Funny New Year Traditions From Around The World

Funny New Year Traditions From Around The World

Dec 03
Funny New Year Traditions From Around The World

We are still all adjusting to the new year or maybe still recovering from the fun of New Year’s eve. But, ever wondered how some countries celebrated this night? Not surprisingly, many New Year’s traditions involve destruction that signifies an “out with the old, in with the new” approach. Some countries take these rituals to extreme lengths. Other areas take a more loving, festive or just outright unusual approach to welcome the New Year. Check out these six funny and odd ways that countries around the world celebrate the new year.

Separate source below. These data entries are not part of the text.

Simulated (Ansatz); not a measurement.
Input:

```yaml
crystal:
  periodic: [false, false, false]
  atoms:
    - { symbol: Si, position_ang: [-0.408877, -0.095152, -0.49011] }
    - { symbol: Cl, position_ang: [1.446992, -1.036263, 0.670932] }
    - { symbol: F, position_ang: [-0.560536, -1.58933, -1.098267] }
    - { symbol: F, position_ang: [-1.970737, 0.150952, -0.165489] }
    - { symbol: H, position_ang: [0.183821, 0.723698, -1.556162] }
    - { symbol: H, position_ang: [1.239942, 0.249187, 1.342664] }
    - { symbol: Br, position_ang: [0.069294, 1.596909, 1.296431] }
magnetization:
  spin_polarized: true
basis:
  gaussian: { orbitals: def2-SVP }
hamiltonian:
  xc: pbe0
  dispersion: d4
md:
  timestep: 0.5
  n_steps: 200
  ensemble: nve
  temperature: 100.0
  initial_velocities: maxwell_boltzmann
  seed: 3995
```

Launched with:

6 Out With The Old In With The New Year Traditions

1. Johannesburg, South Africa

Residents of Johannesburg take the concept of a new start literally when it comes to their worldly possessions, namely furniture and electronics. If it’s broken or doesn’t operate properly, come New Year’s Eve, it’s chuck it out! And woe be to any unassuming reveler under a window or a balcony. The unusual custom dates back to the last decade of the 20th century, after the end of apartheid. Free at last! Free at last! Got some furniture you want to trash?

2. Panama

In the central American country of Panama, New Year’s Eve is the time to symbolically “eliminate” unpopular politicians and celebrities. This is accomplished with the burning of the muñecos. These are dummies or effigies they stuff with fireworks in anticipation of a violent end at midnight, at which time they are set afire and soundly beaten. This custom is meant to destroy the old year’s sins and evil spirits so that good has room to prevail in the new year.

3. Denmark

What says “you’re my good friend” more effectively than, “here’s a pile of broken dishware on your doorstep to clean up”? Apparently, that’s the sentiment of friendly folks in Denmark. No friends to throw dishes at? Go jump in the ocean! No, really. The Viking swim is a Danish New Year’s Eve tradition for about 500 brave (insane!) Danes who dive into Copenhagen’s near-freezing harbor waters on the morning of the 31st of each December.

4. Scotland

If you think fireworks for New Year’s Eve is exciting, has Scotland got a celebration for you. The Stonehaven Fireball festival at Hogmanay is an arsonist’s nirvana. During this New Year’s Eve celebration, 45 or more Scotsmen spin whirling balls of flame over their heads and those of some very trusting spectators. They eventually toss them into the sea, where apparently, some very confused fish can join in welcoming the new year.

5. Siberia

Not to be outdone by friendless Danes, Russians have a cold-water plunge custom, as well. In Siberia. Siberia! These stalwart Siberians hop into a frozen lake grasping onto a tree limb. “Why?” you ask. “Why not?” they reply! If you’re a wuss in Russia, though (i.e. possess a normal fear of leaping into freezing water), you might prefer the champagne challenge. The Russians write down their most fervent desire, burn the paper and toss it into a glass of champagne. They must be sure to drink the champagne before 12:01 am on January 1.

6. ItalyFireworks celebrations

It likely comes as no surprise that one of Italy’s New Year’s traditions is indirectly tied to fashion. If an Italian hopes for good luck, love, and prosperity in the coming year, it hinges on covering their nether regions in red. Scarlet undies are all the rage on the last day of the year. Care should be exercised, though, as this color is the symbol of fertility and thought to also bring babies. You know, like a stork. And to cover this country’s other reputation, that of romance, Venice is host to a mass kissing event at St. Mark’s Square.